Skip to content

fix: addMcpServer returns READY for a restored connection stuck AUTHENTICATING#1869

Open
mattzcarey wants to merge 3 commits into
mainfrom
fix/addmcpserver-false-ready-on-restored-auth
Open

fix: addMcpServer returns READY for a restored connection stuck AUTHENTICATING#1869
mattzcarey wants to merge 3 commits into
mainfrom
fix/addmcpserver-false-ready-on-restored-auth

Conversation

@mattzcarey

@mattzcarey mattzcarey commented Jul 3, 2026

Copy link
Copy Markdown
Contributor

Fixes #1855. Supersedes #1862 — same core fix plus staleness handling for the persisted auth URL, and the id-reuse behavior change flagged by Devin's review is now explicitly documented and pinned by a test.

Problem

addMcpServer() returns { state: "ready" } for an existing connection that is actually stuck in AUTHENTICATING, whenever that connection has no in-memory authProvider.authUrl — which is exactly the state after any Durable Object wake (hibernation / eviction / redeploy). A caller that drives OAuth off the return value believes the server is connected and never re-surfaces the sign-in link, so the flow wedges silently. Meanwhile getMcpServers() (which reads persisted state) reports authenticating for the same server in the same tick.

Root cause

  1. When a connection enters AUTHENTICATING, connectToServer() persists auth_url to the cf_agents_mcp_servers table.
  2. On wake, restoreConnectionsFromStorage() sees the stored auth_url, recreates the connection, and sets connectionState = AUTHENTICATING — but the provider's in-memory authUrl is only ever assigned inside redirectToAuthorization() during a live authorize dance, so it comes back undefined.
  3. addMcpServer's existing-connection early return required connectionState === AUTHENTICATING && authProvider?.authUrl to report authenticating; the restored connection failed the second condition and fell through to READY.

Fix

  • Never report READY for an AUTHENTICATING connection. The early return falls back to the persisted auth_url (already in scope from listServers()) when the in-memory URL is missing, so addMcpServer's return value agrees with getMcpServers().
  • Never serve a dead sign-in link. The persisted URL's OAuth state (nonce + code verifier) expires — 10 minutes for the built-in provider — so a URL restored after a long hibernation may no longer be redeemable at the callback. Before serving a persisted URL, addMcpServer validates its state parameter through the provider's own checkState(); if expired/invalid it falls through to the reconnect path, which mints and re-persists a fresh URL (healing getMcpServers() and broadcasts too). The check fails open: in-memory URLs from a live flow, URLs without a state parameter, and providers that cannot validate are served as before.
  • No auth URL anywhere (degenerate corner): same fall-through — re-run the connect flow. MCPClientConnection.init() is explicitly re-enterable after a 401 → OAuth cycle, and if stored tokens turn out valid this self-heals to READY through the normal discover path.
  • HTTP path reuses the existing server's id (requestedId ?? existingServer?.id ?? nanoid(8)), matching what the RPC path already did. Note this is deliberately broader than the fall-through: re-adding any known (name, url) whose in-memory connection is gone now reuses the stored row's id instead of minting a fresh one and orphaning the row. Pinned by a dedicated test.

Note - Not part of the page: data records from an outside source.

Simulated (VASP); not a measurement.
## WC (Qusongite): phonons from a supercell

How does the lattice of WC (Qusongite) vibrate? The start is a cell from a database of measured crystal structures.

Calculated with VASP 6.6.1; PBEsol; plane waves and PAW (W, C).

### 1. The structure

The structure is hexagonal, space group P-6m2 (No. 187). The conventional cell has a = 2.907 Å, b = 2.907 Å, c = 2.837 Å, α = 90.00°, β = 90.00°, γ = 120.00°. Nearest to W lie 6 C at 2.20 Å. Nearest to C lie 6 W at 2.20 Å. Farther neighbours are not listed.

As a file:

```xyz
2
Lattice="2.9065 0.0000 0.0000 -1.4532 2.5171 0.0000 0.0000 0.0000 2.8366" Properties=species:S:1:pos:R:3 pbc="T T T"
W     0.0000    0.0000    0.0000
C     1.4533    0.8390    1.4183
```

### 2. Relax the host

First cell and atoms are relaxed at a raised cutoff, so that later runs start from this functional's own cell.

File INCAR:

Behavior change to be aware of

A caller that previously received a stale-but-instant authenticating URL for an expired flow now triggers a reconnect; if the MCP server is unreachable at that moment this surfaces as a thrown connection error rather than a dead link. The stale auth_url is also purged from storage by the re-registration.

Tests (TDD, red → green)

  • returns authenticating with the persisted authUrl for a restored connection awaiting OAuth — the issue's exact repro (persisted auth_url row → wake → duplicate addMcpServer); failed with "ready" before the fix. Also pins that addMcpServer agrees with getMcpServers() in the same tick.
  • re-mints instead of serving a persisted authUrl whose OAuth state has expired — seeds the provider's state row aged past the 10-minute TTL; failed (stale URL was served) before the gate.
  • reuses the stored server id when re-adding a known server without a live connection — pins the id-reuse change and that no duplicate row is created.
  • prefers the live in-memory authUrl during an in-flight OAuth flow — pins the existing fast path.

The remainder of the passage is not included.